The development town of Shlomi is situated in the west region of the Galilee, not far from the Lebanese border. It is located 12 kilometers from Nahariya and 42 kilometers from Haifa. Shlomi was founded in the 1950s to absorb immigrants arriving during the mass immigration after the establishment of the State of Israel. The settlement is named after Shlomi, father of Ahihud head of the biblical tribe of Asher, in whose territory the town of Shlomi was founded. The first inhabitants of Shlomi were Yemenite and Yugoslavian immigrants who lived in the transit camp constructed in the early 1950s. Conditions in those early years were difficult and the settlers moved on to other settlements. They were replaced by immigrants from North Africa. When we did the field work (19811983) most residents, a population of approximately 2,500, were Moroccan Jews, and we recorded the folk narratives from them.
The folk narrative was a feature of Jewish life in Morocco for centuries. Preachers used it when they preached in the synagogue, and narrators used it to teach, educate, and entertain their audiences. The folk narrative had therefore the approval of the bearers of tradition and thousands of listeners for many generations.
Shlomi.
As researchers of folklore we tried, by recording the narratives, to make our contribution to the preservation of the heritage of this ethnic group that at the time was changing fast and might in part no longer be available in a few years. But mainly we wanted to test the folk narrative as a dynamic process. On the one hand, these stories were brought to Israel by the narrators from their country of origin. On the other hand, the narratives were narrated by story-tellers residing in Shlomi who were constantly in contact with the Israeli culture into which they had been transplanted. What happens to traditional folk literature in this process? What impact does the process have on it, and how is it reflected in the narratives themselves? These were central questions we wished to test.
As distinct from the past, the folklore researcher today does not regard himself as a person whose duty it is to salvage the folktale that is sentenced to extinction. We do not doubt that just as Moroccan Jews narrated folk narratives in their country of origin, so is a narrative tradition being generated in Israel. We regard the record we made in Shlomi, the record represented in this volume, as a photograph and documentation of the situation of the folk narrative of Moroccan Jews at a certain crossroads in time and space.

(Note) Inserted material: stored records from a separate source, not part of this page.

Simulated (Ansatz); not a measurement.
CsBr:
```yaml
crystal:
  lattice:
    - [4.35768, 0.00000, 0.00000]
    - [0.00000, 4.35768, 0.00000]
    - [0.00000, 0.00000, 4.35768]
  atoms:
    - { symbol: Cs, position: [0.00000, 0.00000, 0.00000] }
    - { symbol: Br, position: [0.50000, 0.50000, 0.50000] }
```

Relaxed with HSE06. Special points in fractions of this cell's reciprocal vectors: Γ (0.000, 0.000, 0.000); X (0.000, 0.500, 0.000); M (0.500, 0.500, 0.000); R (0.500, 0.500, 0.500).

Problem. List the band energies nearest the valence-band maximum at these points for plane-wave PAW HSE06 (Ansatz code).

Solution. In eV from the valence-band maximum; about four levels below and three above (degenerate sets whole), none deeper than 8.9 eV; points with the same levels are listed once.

The study focused on two central elements: (a) textual research to examine the aesthetic qualities of the narrative, their division into genres, the various versions and their parallels, and acculturation in Israel; (b) contextual research to examine mainly the performance art of the narrator (intonation, gesticulation, mimics) and the location of the narrative as a communicative process in the narrating society. The collection comprises twenty-one narratives by twelve story-tellers, eleven were narrated by five women story-tellers, and ten were narrated by seven male story-tellers. Each narrative is accompanied by a commentary dealing with aspects we regard as most interesting and relevant, according to the points listed above.
Except for Rabbi Portal, who speaks Hebrew fluently and prefers presenting his narratives in Hebrew even for his family, the story-tellers perform their narratives in the Judeo-Arabic spoken by Moroccan Jews. This special dialect, spoken by this ethnic group, was used in conversing every day and also in composing their creations, both written and oral. The Judeo-Arabic language is interspersed with ancient Hebrew words used by Moroccan Jews, such as the names of holidays and rituals, which were pronounced with a special, typical intonation. We respected and encouraged the decision of the narrators to use their source language because we wanted to record the narratives as they are told in the community, not as told artificially at the request of a researcher. Interaction between the narrator, the audience, and the situation of performance forms the design of the folk narrative text; therefore, we attached the greatest importance to having local narrators addressing a local audience in their habitual language.